Comment on attachment 374546 [details] Patch View in context: https://bugs.webkit.org/attachment.cgi?id=374546&action=review > Source/JavaScriptCore/ChangeLog:40 > + Local CSE's clobbering iterates all the impure heap values to remove the clobbered one. Since # of impure heap values tend to be proportional to # of DFG nodes we visited, > + each CSE for a basic block gets O(N^2) complexity. To avoid this, we introduce HugeMap. This has the same interface to LargeMap and SmallMap in CSE, but its clobbering > + implementation just clears the map completely. Should we switch to using epochs? Would that help? > Source/JavaScriptCore/dfg/DFGAbstractInterpreterInlines.h:4098 > + // If it is too large, we conservatively clobber the structures. "clobber the" => "clobber all the" > Source/JavaScriptCore/dfg/DFGAbstractInterpreterInlines.h:4121 > + // If it is too large, we conservatively clobber the structures. ditto > Source/JavaScriptCore/dfg/DFGCSEPhase.cpp:446 > + // This is used only for huge basic block. Our usual CSE is quadratic complexity for # of DFG nodes in a basic block. "huge basic block" => "huge basic blocks" > Source/JavaScriptCore/dfg/DFGCSEPhase.cpp:447 > + // This HugeMaps tells conservative results instead of avoiding O(N^2) way. I would say something like: "HugeMaps models results conservatively to avoid an O(N^2) algorithm." Might also be worth saying how results are conservative.

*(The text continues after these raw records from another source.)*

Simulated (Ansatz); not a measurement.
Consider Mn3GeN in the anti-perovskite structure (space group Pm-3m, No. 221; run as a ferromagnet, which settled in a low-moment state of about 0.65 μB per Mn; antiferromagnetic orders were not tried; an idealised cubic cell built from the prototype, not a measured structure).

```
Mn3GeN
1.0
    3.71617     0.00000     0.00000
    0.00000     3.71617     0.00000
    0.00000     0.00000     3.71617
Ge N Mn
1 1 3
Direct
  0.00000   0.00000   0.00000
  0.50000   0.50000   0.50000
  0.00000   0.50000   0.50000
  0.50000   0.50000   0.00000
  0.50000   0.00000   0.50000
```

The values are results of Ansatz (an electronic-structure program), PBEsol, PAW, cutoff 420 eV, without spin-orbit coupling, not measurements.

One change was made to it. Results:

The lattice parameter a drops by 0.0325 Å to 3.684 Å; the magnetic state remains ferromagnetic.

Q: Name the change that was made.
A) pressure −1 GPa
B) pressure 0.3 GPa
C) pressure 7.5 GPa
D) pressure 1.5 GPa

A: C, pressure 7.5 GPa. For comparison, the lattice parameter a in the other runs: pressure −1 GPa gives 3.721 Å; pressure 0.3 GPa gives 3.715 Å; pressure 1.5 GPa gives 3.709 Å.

Comment on attachment 374546 [details] Patch View in context: https://bugs.webkit.org/attachment.cgi?id=374546&action=review Thanks! >> Source/JavaScriptCore/ChangeLog:40 >> + implementation just clears the map completely. > > Should we switch to using epochs? Would that help? Discussed with Saam. It sounds nice, I'll track this in a separate patch. https://bugs.webkit.org/show_bug.cgi?id=200014 >> Source/JavaScriptCore/dfg/DFGAbstractInterpreterInlines.h:4098 >> + // If it is too large, we conservatively clobber the structures. > > "clobber the" => "clobber all the" Fixed. >> Source/JavaScriptCore/dfg/DFGAbstractInterpreterInlines.h:4121 >> + // If it is too large, we conservatively clobber the structures. > > ditto Fixed. >> Source/JavaScriptCore/dfg/DFGCSEPhase.cpp:446 >> + // This is used only for huge basic block. Our usual CSE is quadratic complexity for # of DFG nodes in a basic block. > > "huge basic block" => "huge basic blocks" Fixed. >> Source/JavaScriptCore/dfg/DFGCSEPhase.cpp:447 >> + // This HugeMaps tells conservative results instead of avoiding O(N^2) way. > > I would say something like: > "HugeMaps models results conservatively to avoid an O(N^2) algorithm." > > Might also be worth saying how results are conservative. Fixed.
I also added a configuration to run-jsc-stress-tests to run tests with maxDFGNodesInBasicBlockForPreciseAnalysis=small-value.
Comment on attachment 374546 [details] Patch View in context: https://bugs.webkit.org/attachment.cgi?id=374546&action=review > Source/JavaScriptCore/dfg/DFGCSEPhase.cpp:171 > + if (conservative) > + return heap.kind() == pair.key.heap().kind(); Ah, I think this needs to care m_abstractHeapStackMap's content too. I'll fix this part to maintain m_debugImpureData while this does not affect on the correctness of this algorithm change.
Created attachment 374648 [details] Patch for landing
Committed r247703: <https://trac.webkit.org/changeset/247703>